When Bias Pretends to Be Truth in AI
Large language models can sound confident even when they are wrong. This study pinpoints a sneaky culprit: spurious correlations — statistical shortcuts like linking certain surnames to a nationality. Models absorb these patterns from data and then answer with high certainty, even when the link is false.
What the researchers found
- These bias-driven errors are produced confidently.
- Making models bigger does not fix them.
- Popular detectors — confidence filters and inner-state probing — often miss them.
- They persist even after refusal or safety fine-tuning.
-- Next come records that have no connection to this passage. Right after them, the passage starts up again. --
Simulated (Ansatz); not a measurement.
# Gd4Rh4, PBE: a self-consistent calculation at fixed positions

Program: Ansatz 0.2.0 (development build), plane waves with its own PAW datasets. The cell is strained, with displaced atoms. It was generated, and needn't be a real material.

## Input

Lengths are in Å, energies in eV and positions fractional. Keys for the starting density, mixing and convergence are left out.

Why? A model’s confidence often tracks how common a pattern is in training data, not whether it is true. When the pattern is spurious, confidence misleads both the model and our detectors.
What’s needed: methods that audit correlations, run counterfactual checks, and stress-test models with controlled synthetic data — instead of trusting confidence alone.
Bias can masquerade as truth — and our detectors can be fooled, too.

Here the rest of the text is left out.